Heather Maclean, author of Toward a Secret Sky, shows us the vibrant landscapes that inspired the settings for several YA novels.

YA: On Location
Visit the fantastic real-life settings of YA novels

Often where a novel is set is so integral to the story, it becomes almost a character itself. While fantasy worlds are nice to dream about, check out these amazing real-life locations in some of our favorite YA titles, including how they inspired the authors and some of their personal photographs.

The Scottish Highlands & London
‘Toward a Secret Sky’ by Heather Maclean

Honeymooning in Great Britain with my Scottish husband was the first time I ever left the United States, and I was blown away by the wildness and wonder of the country: the mist that rolls in without warning; the fifty different kinds of rain; the rugged beauty and harshness of everything. There’s something so magical about a tiny place that’s been occupied for thousands of years: every step you take, you’re walking on the bones of history, thousands of stories, both old and new.

I knew it was the perfect setting for my YA adventure romance, that it would add to the thrill of the story. In fact, I’m so passionate about the U.K. that to celebrate the release of Toward a Secret Sky, I’ve partnered with VisitLondon.com to give away a trip to London so a young reader can follow in Maren’s footsteps! (To enter, visit www.towardasecretsky.com).

(Photos: Heather Maclean)

Aberlady, Scotland
‘Wait for Me’ by Caroline Leech

Another author smitten with Scotland’s storytelling potential is native Caroline Leech. She set her YA debut Wait for Me, a World War II historical romance, on a farm near the village of Aberlady in East Lothian, Scotland. The village sits on the southern shore of the Firth of Forth, a major river estuary which lets out into the North Sea.

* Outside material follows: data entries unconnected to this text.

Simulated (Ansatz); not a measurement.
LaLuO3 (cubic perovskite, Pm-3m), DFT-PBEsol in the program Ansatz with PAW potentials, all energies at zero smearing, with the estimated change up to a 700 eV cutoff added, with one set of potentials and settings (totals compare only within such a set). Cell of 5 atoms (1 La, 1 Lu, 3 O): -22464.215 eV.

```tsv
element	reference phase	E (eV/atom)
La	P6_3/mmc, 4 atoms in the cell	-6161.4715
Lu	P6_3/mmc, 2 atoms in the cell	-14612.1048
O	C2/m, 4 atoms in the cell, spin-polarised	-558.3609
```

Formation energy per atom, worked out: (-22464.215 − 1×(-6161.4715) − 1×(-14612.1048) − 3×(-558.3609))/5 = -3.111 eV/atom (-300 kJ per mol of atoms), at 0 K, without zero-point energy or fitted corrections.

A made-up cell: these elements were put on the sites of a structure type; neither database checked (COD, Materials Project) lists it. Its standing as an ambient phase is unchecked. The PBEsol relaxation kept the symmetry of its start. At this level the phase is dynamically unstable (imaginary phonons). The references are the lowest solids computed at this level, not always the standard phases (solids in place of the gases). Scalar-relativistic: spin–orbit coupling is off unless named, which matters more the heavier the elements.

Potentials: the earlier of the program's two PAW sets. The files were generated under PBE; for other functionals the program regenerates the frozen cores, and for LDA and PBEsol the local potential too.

While the farmhouse of the book’s “Craigielaw Farm” now sits on a golf course, there was a real prisoner of war camp nearby in the 1940s. During the last year of the war, German and Italian prisoners were sent out to work on the land around the village. Only after the book was written did Leech discover that there had been romances between some of those prisoners and local girls, just as she’d written in her story.

(Photos: Caroline Leech)

Africa
‘City of Saints and Thieves’ by Natalie C. Anderson

Natalie C. Anderson’s YA thriller is set in Kenya and the Congo, places the author became intimately familiar with after having spent a decade working with NGOs and the UN on refugee issues in Africa. For years, she listened to the stories of people displaced by conflict, stories she couldn’t forget.

During one trip to Kenya, she decided to give voice to some of those experiences with the fictional story of a young girl whose mother is murdered and who must turn to thievery to survive. The lush landscape comes alive, alternating between friend and foe as protagonist Tiny travels back to her home village for answers.

(Photos: Natalie C. Anderson)

Russia
‘The Bear & The Nightingale’ by Katherine Arden

This fairy-tale infused novel takes place in the Russian wilderness which author Arden describes as the “perfect terrain for a novelist.”

“I chose to set my book in Russia because I had a lot of background knowledge to draw on; I had studied in Russia for nearly two years, I had a degree in Russian language,” she says. “I love the way the Russian culture (and Russian fairy tales in particular) seem to hover for a Western reader, right on the edge of familiar and strange,” she says.

(Photos: Katherine Arden)

Montana
‘The Edge of Everything’ by Jeff Giles

Spectacular locations don’t always have to be halfway around the world. Jeff Giles and his family had been going to his father-in-law’s ranch in northwest Montana for years when inspiration struck.

“The first idea I ever had for The Edge of Everything is what turned into the opening sequence: a teenage girl sees someone trying to kill someone else by drowning him in a hole in a frozen lake, and decides that she has to put a stop to it,” he says. “I immediately pictured the story unfolding in Montana because the landscape is so big, gorgeous and vast — and can be so scary when the weather turns ugly.”

Before the novel was finished, Jeff and his family relocated to the Flathead Valley. “Everywhere I went became part of the book and helped me shape the plot.”

(Photos: Jeff Giles)

When you’re plotting your next vacation, consider a book-inspired trip. It might just inspire you!

About the author

Heather Maclean, mother of three, is a Princeton graduate and the founder of Little Laureate, an award-winning educational children’s media company. Named one of the ’16 Best Entrepreneurs in America’ by Sir Richard Branson, she accompanied the adventurous business legend on a 50,000-mile trip around the world, alternately helping improve the lives of others (designing sustainable development initiatives in South Africa) and fearing for her own (rappelling out of a Black Hawk helicopter in a Moroccan sandstorm). Heather began her career at Disney, where she had the distinction of being the first person ever to answer Mickey Mouse’s email. When not castle hunting in her husband’s native Scotland, she and her clan happily reside in Michigan.